United States District Court, Third Circuit

December 5, 2013

JAMES T. WYNDER, et al. Respondents


WILLIAM W. CALDWELL, District Judge.

I. Introduction

On September 20, 2007, the petitioner, Raymond Ziomek, filed a counseled petition under 28 U.S.C. § 2254 challenging his conviction and sentence in the Court of Common Pleas of Luzerne County, Pennsylvania. In those state proceedings, Petitioner pled guilty in February 1981 to murder generally, abuse of a corpse and criminal mischief. After a degree-of-guilt hearing, the court found him guilty of first-degree murder. In May 1981, he was sentenced to an aggregate term of life plus two to four years' imprisonment.

On February 13, 2008, we dismissed the 2254 petition as time-barred. Ziomek v. Wynder , 2008 WL 416887 (M.D. Pa.). We are considering two motions challenging that ruling: (1) a counseled motion, filed on April 2, 2009, styled as a "petition for habeas corpus pursuant to 28 U.S.C. § 2254, " but which actually requests that the February 13 order be reopened and the 2254 petition be considered on the merits; and (2) a pro se motion filed pursuant to Fed.R.Civ.P. 60(b)(6) on February 19, 2013.[1]

II. Discussion

A. The Counseled Motion

As noted, the counseled motion is styled as a 2254 petition, but since substantively it requests that we reopen the judgment, we will treat it as a motion under Fed.R.Civ.P. 60(b)(6).

Rule 60(b)(1) through (5) allows relief from a judgment in five specific situations.[2] Rule 60(b)(6), the catchall provision, allows relief from a judgment for "any other reason that justifies relief." Fed.R.Civ.P. 60(b)(6).[3] Like motions made under the other subdivisions of Rule 60(b), a motion under Rule 60(b)(6) "must be made within a reasonable time." Rule 60(c)(1). "What constitutes a reasonable time' depends on the circumstances of each case. [citation omitted]. A court considers many factors, including finality, the reason for delay, the practical ability for the litigant to learn of the grounds relied upon earlier, and potential prejudice to other parties." In re: Diet Drugs , 383 F.App'x 242, 246 (3d Cir. 2010)(nonprecedential).

Because a motion under Rule 60(b)(6) can be granted "for any other reason that justifies relief, " the party seeking such relief must show "extraordinary circumstances" as a way of respecting the separate interest in the finality of judgments. Budget Blinds, Inc. v. White , 536 F.3d 244, 255 (3d Cir. 2008). If an extreme and unexpected hardship will result if relief is not granted, then extraordinary circumstances have been shown. Id. "This hardship' requirement may sometimes be satisfied when the judgment precluded an adjudication on the merits.'" Id. (quoted case omitted). A delay in filing a Rule 60(b)(6) motion must also be justified by extraordinary circumstances. In re: Diet Drugs , 383 F.App'x at 246.
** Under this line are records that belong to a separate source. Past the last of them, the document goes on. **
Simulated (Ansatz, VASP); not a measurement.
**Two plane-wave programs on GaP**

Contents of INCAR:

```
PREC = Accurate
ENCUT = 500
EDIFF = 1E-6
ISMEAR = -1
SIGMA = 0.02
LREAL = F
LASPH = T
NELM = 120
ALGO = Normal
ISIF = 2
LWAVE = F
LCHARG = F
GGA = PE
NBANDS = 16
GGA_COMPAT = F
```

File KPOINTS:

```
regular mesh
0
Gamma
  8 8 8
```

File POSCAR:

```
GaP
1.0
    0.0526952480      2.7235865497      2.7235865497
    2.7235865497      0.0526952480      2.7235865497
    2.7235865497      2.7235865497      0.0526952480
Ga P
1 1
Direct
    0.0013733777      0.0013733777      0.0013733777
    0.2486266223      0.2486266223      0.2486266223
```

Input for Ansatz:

In the instant case, as noted above, on February 13, 2008, we denied the 2254 petition as barred by the statute of limitations, after performing the typical calculation involving statutory and equitable tolling. The counseled motion, filed April 2, 2009, argues we should grant relief because: (1) the memorandum and order denying the petition was never sent to Petitioner's counsel, although it was sent to Petitioner; and (2) the petition was timely, based on statutory and equitable tolling, contrary to the court's analysis.

We will deny the counseled motion. First, the motion does not establish extraordinary circumstances for the delay in filing the motion. We see no reason to disagree with counsel that he was not sent the order denying the 2254 petition at the time it was filed. A review of the docket indicates it was only sent to Petitioner. However, the motion does not inform us when counsel did obtain a copy, as it only says that he "was not given timely notice." (Doc. 9, ECF pp. 2, 3). In the absence of an allegation concerning when counsel actually received notice, we cannot conclude that the motion was filed within a reasonable time.

Second, the motion does not otherwise establish extraordinary circumstances. In seeking relief from the judgment, it only reiterates points we dealt with in deciding that the 2254 petition was time-barred. This is not enough. See Holland v. Holt , 409 F.App'x 494, 497 (3d Cir. 2010)(nonprecedential)(no extraordinary circumstances when party merely reargues the merits of his claims).

B. The Pro Se Rule 60(b)(6) Motion

The pro se motion also argues that we erred in deciding that the 2254 petition was untimely, but presents a new argument. The motion argues we made a factual error in saying that Petitioner's second state postconviction relief petition, filed January 3, 1997, was denied by the trial court on February 25, 1997. Ziomek v. Wynder , 2008 WL 416887, at *1, 3. This led us to conclude that the tolling of the limitations period by the second postconviction petition ended on March 27, 1997, the expiration of the period for appealing the trial court's order, when Petitioner did not take an appeal. Id. at *3. With the limitations period running again, we then decided that the deadline for ...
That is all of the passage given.